Concerned by such mailings, the Harvard-Radcliffe Parents Association has warned parents in its newsletter that it is University policy not to release students' addresses. The warning urges parents to send the Parents Association solicitations they receive.
Eleanor C. Marshall, assistant to the director of the Parents Association, said yesterday that the association has received many complaints during the past five years from parents who ordered packages that were either not delivered or incomplete. The association received a letter this week from a parent who claimed the company did not deliver one of the two kits ordered, Marshall added.
Archie C. Epps III, dean of students, said yesterday that he did not know how the firm had obtained Harvard students' addresses. Epps and Marshall said the University never divulges information concerning students.
John N. Cinotti, a U.S. Postal Inspector in Boston, said yesterday that he had investigated the company several years ago, in response to these and similar complaints, but found no basis for legal action against the firm.
Massachussetts resident Michael L. Corvin runs the firm, which sells kits to schools nationwide under the name The Student Rescue Committee, Cinotti said, Corvin was unavailable for comment yesterday.
Cinotti said that while the mailings give the impression that the organization is student-run on the individual campuses, in fact Corvin is in charge of the company and all payments go directly to him.

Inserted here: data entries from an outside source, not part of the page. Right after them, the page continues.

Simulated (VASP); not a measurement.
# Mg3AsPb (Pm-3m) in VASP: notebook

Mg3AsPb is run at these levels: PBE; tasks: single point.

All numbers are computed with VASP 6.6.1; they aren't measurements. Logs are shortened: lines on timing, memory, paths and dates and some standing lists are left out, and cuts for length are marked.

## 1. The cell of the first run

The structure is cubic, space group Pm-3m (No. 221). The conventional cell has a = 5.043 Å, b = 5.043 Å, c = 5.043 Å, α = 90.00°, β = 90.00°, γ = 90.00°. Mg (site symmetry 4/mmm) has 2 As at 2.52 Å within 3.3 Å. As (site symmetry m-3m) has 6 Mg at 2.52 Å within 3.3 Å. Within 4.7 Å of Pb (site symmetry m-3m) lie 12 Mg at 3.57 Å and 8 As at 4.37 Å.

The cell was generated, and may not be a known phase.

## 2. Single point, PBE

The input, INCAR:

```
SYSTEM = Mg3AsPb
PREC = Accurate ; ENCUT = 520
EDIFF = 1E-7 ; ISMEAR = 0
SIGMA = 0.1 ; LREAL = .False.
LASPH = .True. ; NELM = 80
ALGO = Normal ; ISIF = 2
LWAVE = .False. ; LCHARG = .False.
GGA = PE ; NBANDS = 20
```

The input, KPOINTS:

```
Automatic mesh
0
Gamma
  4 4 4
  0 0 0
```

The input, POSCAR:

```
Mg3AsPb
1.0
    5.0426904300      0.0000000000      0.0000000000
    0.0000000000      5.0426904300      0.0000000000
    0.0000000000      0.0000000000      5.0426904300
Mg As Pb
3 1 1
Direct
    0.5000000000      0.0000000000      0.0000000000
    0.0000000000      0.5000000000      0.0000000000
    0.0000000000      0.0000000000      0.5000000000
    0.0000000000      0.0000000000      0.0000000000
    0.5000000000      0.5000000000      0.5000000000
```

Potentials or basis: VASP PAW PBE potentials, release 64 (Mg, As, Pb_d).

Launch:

Although many customers have complained, the firm delivers most of the kits, Cinotti said, adding that Corvin has refunded money to dissatisfied clients Corvin tells customers that kits that do not arrive may be lost in the mail or stolen in dorms, Cinotti said.
The survival kit, which sells for $9.45, includes fruit, cheese, candy and other snacks. The company also offers a "knowledge hammer" for an extra $1.25.